Written to respond to cases where a bishop leaves the Episcopal Church for the Roman Catholic church, the canon used by Bishop Schori against Bishop Wantland states the “bishop is released from the obligations of all ministerial offices, and is deprived of the right to exercise the gifts
US Presiding Bishop deposes Church of England Bishop: CEN 1.28.09 January 28, 2009Posted by geoconger in Canon Law, Church of England, Church of England Newspaper, The Episcopal Church.
|The Presiding Bishop of the US Episcopal Church has announced that she has deposed a bishop of the Church of England from the ordained ministry.
On Jan 23, Presiding Bishop Katharine Jefferts Schori announced that she had accepted the voluntary renunciation of ministry given to her by the Rt Rev Henry Scriven, Mission Director for South America of the newly merged South American Mission Society (SAMS) – Church Mission Society (CMS) and removed him from the ranks of the ordained ministry.

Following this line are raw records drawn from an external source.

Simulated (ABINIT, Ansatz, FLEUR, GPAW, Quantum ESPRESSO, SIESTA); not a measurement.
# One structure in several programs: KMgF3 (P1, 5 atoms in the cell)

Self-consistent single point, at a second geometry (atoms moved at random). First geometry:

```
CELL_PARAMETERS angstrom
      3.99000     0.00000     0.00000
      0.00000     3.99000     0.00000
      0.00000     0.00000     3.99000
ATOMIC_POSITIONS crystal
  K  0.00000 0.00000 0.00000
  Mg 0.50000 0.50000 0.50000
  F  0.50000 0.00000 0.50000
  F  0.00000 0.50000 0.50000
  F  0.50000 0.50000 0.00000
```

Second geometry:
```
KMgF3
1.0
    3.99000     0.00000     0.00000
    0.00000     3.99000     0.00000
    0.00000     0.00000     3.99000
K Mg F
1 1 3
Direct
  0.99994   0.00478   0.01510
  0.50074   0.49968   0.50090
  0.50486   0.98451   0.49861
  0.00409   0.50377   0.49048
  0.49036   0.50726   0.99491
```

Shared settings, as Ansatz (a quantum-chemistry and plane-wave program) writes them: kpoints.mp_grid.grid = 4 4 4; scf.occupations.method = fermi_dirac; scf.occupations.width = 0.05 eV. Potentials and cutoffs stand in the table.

Under the terms of American Canon law Bishop Scriven is now “released from the obligations of all ministerial offices, and is deprived of the right to exercise the gifts and spiritual authority as a minister of God’s word and sacraments conferred in ordination.”
However in a statement given to The Church of England Newspaper, Bishop Scriven denied that he had ever renounced his orders, and stated that he was at a loss to understand the presiding bishop’s actions.
Read it all in The Church of England Newspaper.
The Bishop of Fort Worth has called upon US Presiding Bishop Katharine Jefferts Schori to honor due process and the rule of law, and give him an opportunity to respond to charges he has “abandoned” his priestly orders.
On Dec 31, the Rt. Rev. Jack Iker—speaking through his attorney Marshall Searcy—wrote to Bishop Schori contesting the legality of her attempts to remove him from office and from the ordained ministry. He charged the Presiding Bishop had perverted the rule of law in the church and that her novel interpretations of the canons in aid of expelling out the last Anglo-Catholics from the Episcopal Church were creating further division within the Anglican Communion.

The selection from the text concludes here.